Eventually he asked me this question: do you want to be here?
“Not really,” I said.
“Then why did you go?” He asked like he’d really found some hole in the plot of my life.
“Because visiting this place isn’t about me. It’s about your mom, and I love her, so I went.”
He gave me this long confused, why would a gown human do anything they didn’t want to do, look.
“Well I think this place is stupid and if I could drive I’d be out of here,” he said.
I thought about laying into him. I thought about telling him to suck it up and be a good sport, but I had a feeling he would just dig in his heels, and act like a martyr, when what I really wanted was for him to understand an important lesson about what love actually looks like.
“Listen, I love mom and she loves these sorts of places, so I go without complaining because that’s what love looks like.”
He rolled his eyes, and said “going to a wildlife refuge has nothing to do with love.”
“Oh son, it totally does. When you love someone, it can’t just be words. It’s got to be actions, too.”
I raised my hands and gestured to the swamp land and the boardwalk, and the signs describing the animals habitats.
“Going to a place like this when you don’t really want to is the purest form of love.”

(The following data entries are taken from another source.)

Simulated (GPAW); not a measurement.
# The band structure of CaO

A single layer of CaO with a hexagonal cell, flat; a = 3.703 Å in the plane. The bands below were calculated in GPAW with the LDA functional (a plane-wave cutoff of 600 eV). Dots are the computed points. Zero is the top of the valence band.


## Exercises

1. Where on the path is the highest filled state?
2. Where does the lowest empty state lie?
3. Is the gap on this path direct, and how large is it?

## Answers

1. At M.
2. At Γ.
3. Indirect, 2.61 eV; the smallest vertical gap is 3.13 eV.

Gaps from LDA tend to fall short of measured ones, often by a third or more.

He clearly didn’t like my answer.
“Listen, love can’t always be about you. Chances are you are going to fall in love some day, and that person might be perfect for you, but you will still be different people. And sometimes being in love with someone means going shopping for something that isn’t for you, or to a restaurant that you don’t really like, but your partner does. And if you want that person to know that you love them, you don’t complain, and you don’t call the thing stupid. You just go because you want to see them be happy. And do you know what happens when you do that?”
“What” he said.
“That person feels appreciated,” I said.
Then I pointed at his mother who was grinning ear to ear as she took a picture of a great white heron.
He thought about what I said. He kicked the dirt. Then he said, “fine.”
It wasn’t an angry “fine” or an I don’t like it “fine” but an “I understand fine.”
And by the time we made it back to the car to go home my wife looked at our son and said, “you’ve been very quiet.” He looked at his mother, and shrugged, and in so many ways what he was really saying was “I love you.